Sebastian Coe is presenting himself as the reform candidate in the race for the IOC presidency Attila KISBENEDEK / AFP
SPORTS

Coe hopes to win IOC presidency

‘If you’ve got really smart people around you and your ambition as a leader is to have people that are smarter than you around you, then use them. Don’t micromanage.’

Agence France-Presse

PARIS, France (AFP) — Sebastian Coe said on Friday he feels he has a fighting chance of becoming the next leader of the Olympic movement after he and his rivals faced an intense day of presentations.

In an interview at AFP’s headquarters in Paris, the president of World Athletics spoke about trying to convey his vision of the Olympic future in a short speech to his fellow International Olympic Committee (IOC) members in Lausanne 24 hours earlier, with the candidates not allowed to face questions.

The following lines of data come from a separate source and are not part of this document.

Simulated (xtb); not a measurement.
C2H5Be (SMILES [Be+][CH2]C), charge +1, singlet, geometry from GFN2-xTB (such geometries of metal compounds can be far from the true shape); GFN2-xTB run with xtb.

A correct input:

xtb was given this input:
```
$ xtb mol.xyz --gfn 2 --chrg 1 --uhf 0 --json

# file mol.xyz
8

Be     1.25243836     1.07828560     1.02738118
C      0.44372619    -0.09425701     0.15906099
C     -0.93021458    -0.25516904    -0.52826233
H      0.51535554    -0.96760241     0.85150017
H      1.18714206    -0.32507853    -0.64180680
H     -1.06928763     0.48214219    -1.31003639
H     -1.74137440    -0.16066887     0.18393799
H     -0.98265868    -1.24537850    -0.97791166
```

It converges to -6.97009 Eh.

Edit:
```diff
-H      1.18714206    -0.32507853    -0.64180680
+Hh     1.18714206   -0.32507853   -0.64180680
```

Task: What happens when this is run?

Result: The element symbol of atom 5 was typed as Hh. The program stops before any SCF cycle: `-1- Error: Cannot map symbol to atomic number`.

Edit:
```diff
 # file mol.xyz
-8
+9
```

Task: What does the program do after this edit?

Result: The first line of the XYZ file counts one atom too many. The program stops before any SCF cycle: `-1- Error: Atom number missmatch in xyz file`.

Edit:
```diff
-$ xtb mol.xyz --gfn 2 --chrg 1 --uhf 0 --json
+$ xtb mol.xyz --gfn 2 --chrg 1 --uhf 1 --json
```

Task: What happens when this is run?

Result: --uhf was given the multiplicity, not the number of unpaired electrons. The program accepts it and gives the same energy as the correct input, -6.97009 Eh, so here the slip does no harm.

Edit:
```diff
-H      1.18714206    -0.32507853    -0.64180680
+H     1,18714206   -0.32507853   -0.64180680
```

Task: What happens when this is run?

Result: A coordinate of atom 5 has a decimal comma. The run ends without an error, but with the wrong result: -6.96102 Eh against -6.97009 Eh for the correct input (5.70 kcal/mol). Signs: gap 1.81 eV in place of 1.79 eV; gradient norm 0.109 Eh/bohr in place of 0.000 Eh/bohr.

“You can’t do a great deal in 15 minutes, once you’ve sort of had a few words of pleasantries and got your other eye on a countdown clock,” Coe said.

“I hope I was able to convey a serious approach to the role, that this isn’t a one-off.”

“You know, the presentation is important, but content is important.”

Coe is not the only one of the seven hopefuls to argue for an IOC in which the members have a greater voice — “I think it’s critical,” he said — but he argues that he has already put his money where his mouth is.

“One of the things that I think I have achieved at World Athletics is I had a very top-down organisation,” the Briton said.

“I’m not remotely comparing what I inherited at World Athletics with the International Olympic Committee, but the general proposition is that my style is very clear.”

“If you’ve got really smart people around you and your ambition as a leader is to have people that are smarter than you around you, then use them. Don’t micromanage.”

Coe undoubtedly ruffled feathers within the Olympic movement by deciding to pay prize money to gold medal winners in athletics, starting at last year’s Paris Olympics.

It was a move that he argues was “aligned to what we felt were the interests of the sport” but which he made without consulting his fellow federations.

One of Coe’s leading rivals for the IOC job, Zimbabwean sports minister Kirsty Coventry, said on Thursday she would prefer to give athletes financial assistance early in their careers.

“I did say to the ASOIF (Association of Summer Olympic International Federations), on reflection, I would have announced it and done it in a different way,” Coe said.